(by Simone Perotti)
In a few hours I’m boarding on Mediterranea again. I’m going back to where I’ve built a new world together with a bunch of adventurers. Every time I board on that boat I wonder whether I’ll be able to represent that world, to live it. There are places, centres of projects and ideas, centres of researches and dreams, that overcome oneself, and one has to deserve them rather than having them serve him or her.
Then I wonder: “Will those about to board be able to see? Which mood, which curiosity will accompany them?”. Have I, have we been able to illustrate what we are doing for years now? Who knows… If I met them on my way to the boat, I would ask them. I would do my best to deter them from boarding. I would like to tell them that sailing is foolish and anachronistic in an age of speed, sailing is a sacrifice in an age of comfort. Yet, I believe it would be in vain. A real route does not lead back to the place of boarding, nor to that of destination. Whoever decides to set sail may not know what to expect, may not understand where he or she is going, but feels something. And I believe this is enough.
Immersed in the changeable Mediterranean flowing under our hull, we have changed our scene already three times this year: from Sicily in Sciacca, Mazara and Trapani, existential prosthesis of a still possible humanity, to rugged and intense southern and western Sardinia, up to the wild and unchanging Corsica.
Last night in your bed and now that you are reading, Mediterranea was sailing in the dark and then in the light between Corsica and Nice, in open waters, on a long hopeful and brave transfer, loaded with emotions bursting from the dreams of its honourable and true crew.
Now it’s up to me the westward route, the French Riviera, Cannes, Porquerolles, Toulon, Marseille, then following an arched route to Sète, Costa Brava, Barcelona, the Balearic Islands… and onward to Gibraltar, Lagos and up to Lisbon in mid-September. The time to thank the captains and the crews that led Mediterranea there, with true and conscious gratitude,… the time for a short leap between pier and stern (a tiny step for a man, but a huge step for a sailor). And Mediterranea will set sail again, the 13thousandth mile to be sailed.
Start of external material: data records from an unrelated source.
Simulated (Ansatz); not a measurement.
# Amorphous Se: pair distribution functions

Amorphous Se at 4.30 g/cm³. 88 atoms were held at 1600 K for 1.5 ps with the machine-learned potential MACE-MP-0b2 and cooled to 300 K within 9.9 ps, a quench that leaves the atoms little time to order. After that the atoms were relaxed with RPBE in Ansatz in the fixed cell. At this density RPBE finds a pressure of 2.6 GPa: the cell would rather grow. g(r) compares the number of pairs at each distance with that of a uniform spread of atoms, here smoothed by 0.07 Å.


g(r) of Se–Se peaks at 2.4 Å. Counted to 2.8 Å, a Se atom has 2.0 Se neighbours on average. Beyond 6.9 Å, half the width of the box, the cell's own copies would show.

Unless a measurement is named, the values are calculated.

As usual, before boarding again, I wonder “Will I be up to the mark?”, not to perform a task, as tasks are being performed one way or the other, but to face the sea. Sailors sail with questions. Questions are their “apparent” wind, with no real certainty. And true crews do the same, when they escape distractions of the mainland, when they forget the rage that led them leaving. Sailors look at weather maps, follow developing forecasts for Mistral, the harsh wind blowing from Europe. Alone, silent sailors shrug. “We’ll see”, they cut short. Before leaving their terrestrial home, sailors search their bags, trying to figure out if anything is missing. But their bags are always empty. What they need for sailing has no shape, no volume, but takes up much room.